Jacob Rigney – It’s not the same thing, it’s better. Because it’s in writing. So you can prove exactly what you told them. So there’s no question about whether or not the person was… Whether the rights were fully explained to the person, you know what I mean? Spoiler alert. The police officer is never gonna come into court later and say oh I don’t think I told her that she had the right to attorney. Right? He’s always gonna come in later and say no I told her all those things. I told her… Right. So if it’s written down that everyone knows exactly what the defendant was told. And then there’s no question about whether or not it was accurate. Or about whether he was really advised, whether Chad was really advised of those things. So that’s why it’s better. That it’s written. And they usually do that.
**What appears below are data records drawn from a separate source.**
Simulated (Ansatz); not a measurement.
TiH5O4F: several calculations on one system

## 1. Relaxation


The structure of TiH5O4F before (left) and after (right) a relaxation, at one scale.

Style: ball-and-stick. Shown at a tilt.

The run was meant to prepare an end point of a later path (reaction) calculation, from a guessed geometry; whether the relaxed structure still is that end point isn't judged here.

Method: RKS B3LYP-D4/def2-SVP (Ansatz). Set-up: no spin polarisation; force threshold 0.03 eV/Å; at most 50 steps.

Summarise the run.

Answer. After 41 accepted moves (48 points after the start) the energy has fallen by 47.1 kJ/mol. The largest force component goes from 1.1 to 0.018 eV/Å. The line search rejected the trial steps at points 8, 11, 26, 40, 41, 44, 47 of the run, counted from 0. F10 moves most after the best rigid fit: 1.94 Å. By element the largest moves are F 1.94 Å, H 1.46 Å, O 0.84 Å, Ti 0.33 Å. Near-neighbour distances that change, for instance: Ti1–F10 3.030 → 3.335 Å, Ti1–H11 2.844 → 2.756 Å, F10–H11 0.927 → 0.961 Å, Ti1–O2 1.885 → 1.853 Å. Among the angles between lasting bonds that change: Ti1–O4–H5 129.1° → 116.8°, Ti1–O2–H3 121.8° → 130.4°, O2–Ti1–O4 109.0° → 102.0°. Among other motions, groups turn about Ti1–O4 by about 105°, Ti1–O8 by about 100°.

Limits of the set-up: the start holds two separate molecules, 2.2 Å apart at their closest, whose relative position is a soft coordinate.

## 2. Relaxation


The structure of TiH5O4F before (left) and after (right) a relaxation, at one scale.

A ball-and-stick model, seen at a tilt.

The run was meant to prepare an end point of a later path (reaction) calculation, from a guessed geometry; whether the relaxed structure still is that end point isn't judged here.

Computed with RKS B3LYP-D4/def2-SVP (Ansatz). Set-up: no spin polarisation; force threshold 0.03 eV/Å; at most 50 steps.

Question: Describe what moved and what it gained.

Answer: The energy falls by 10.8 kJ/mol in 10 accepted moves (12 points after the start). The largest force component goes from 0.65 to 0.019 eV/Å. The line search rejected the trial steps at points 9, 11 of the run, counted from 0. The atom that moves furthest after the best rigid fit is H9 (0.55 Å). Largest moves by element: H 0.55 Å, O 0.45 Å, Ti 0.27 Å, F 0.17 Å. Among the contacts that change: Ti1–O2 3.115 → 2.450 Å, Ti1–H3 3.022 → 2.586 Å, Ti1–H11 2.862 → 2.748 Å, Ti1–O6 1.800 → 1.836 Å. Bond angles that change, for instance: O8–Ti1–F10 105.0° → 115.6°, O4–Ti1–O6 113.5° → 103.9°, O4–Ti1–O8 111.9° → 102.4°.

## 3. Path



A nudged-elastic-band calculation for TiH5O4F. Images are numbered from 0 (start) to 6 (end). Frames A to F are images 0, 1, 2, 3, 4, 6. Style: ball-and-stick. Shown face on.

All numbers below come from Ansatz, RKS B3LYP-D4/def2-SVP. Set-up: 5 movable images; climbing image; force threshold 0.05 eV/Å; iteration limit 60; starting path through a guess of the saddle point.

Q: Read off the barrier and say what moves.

Kassi Rigney – It’s exactly what’s written on the card. If you didn’t know that most officers carry around a Miranda card, and they read right from it, verbatim. And that’s from case law. And then the advisement is verbatim from that case law. Courts put their stamp of approval. So this is it. And this is where it is. So it’s the same thing, but yeah it’s a record that, you know, two people… They signed it. So.

Teri Ulm – I think this is a win for the defendant in this case. For my understanding now the case goes back to the trial court and continues on without the evidence of any of her answers to the questions after she asked to leave.

Jacob Rigney – Well maybe. But yeah it was… to give you an idea of the procedure, it was an interlocutory appeal. So the defense attorney at the trial level requested the trial judge suppress portions of her statement after she said she wanted to go home. And the judge granted that request. He actually asked, I think the defense attorney attempted several different suppression issues, but that’s the only one that the court granted. The state sought interlocutory appeal so before the case could go further at the trial level the state tried to get the appeals court to overrule the trial court judge on that ruling about the statement. The appeals court said, no. The trial court judge was right. Leave us alone state. But the state still has I think 30 or 45 days, depending on how they did it, depending on how they appealed, to go to the Indiana Supreme Court and argue that the appeals court and the trial court judge got it wrong. If that’s what they want to do. And with a federal Miranda issue like this, in theory, it could end up at the US Supreme Court as well. I’m not saying it will. The state may even not bother with sending it to the Indiana Supreme. But the Indiana Supreme Court has trended, I think, a little more conservative lately than it had been in the past. And I think it trends a little more conservatively than the appeals court does as well. So you know the Attorney General’s Office who handles those appeals may decide that they’ll have more friendly ears in the Indiana Supreme Court. So they may very well try to appeal it up there. We don’t know yet. I don’t know how old that that case is. I didn’t notice when it was handed down.

Teri Ulm – It came out this week.

Jacob Rigney – Yeah. So they’ve got 30 days from when it was handed down to decide if they want to go further up. But yeah. If they don’t then it will go back to the trial court with that trial court’s ruling set in stone essentially.

Indiana Court of Appeals Opinion – Daniel Wahl and Saundra Wahl v. The State of Indiana

Teri Ulm – So the next case we’re going to talk about is very sad and tragic case. It’s a husband and wife. Daniel Wahl and Saundra Wahl v. The State of Indiana. The Wahls appealed their conviction for involuntary manslaughter. And in this opinion, two judges agreed with the trial court, and one judge dissented. But there’s so much more to this case than what I just said. It seems like they had two jury trials. Like one jury trial they lost. They appealed it individually. It went up to the Supreme Court where they consolidated it and then I got kicked back down for a new jury trial. And then now they’re appealing the second jury verdict.

Jacob Rigney – Right. They lost again. They lost again.

Teri Ulm – One of the things I found very sad about this case is the fact that a 20 month old little boy lost his life, tragically, in a basement of a home daycare facility.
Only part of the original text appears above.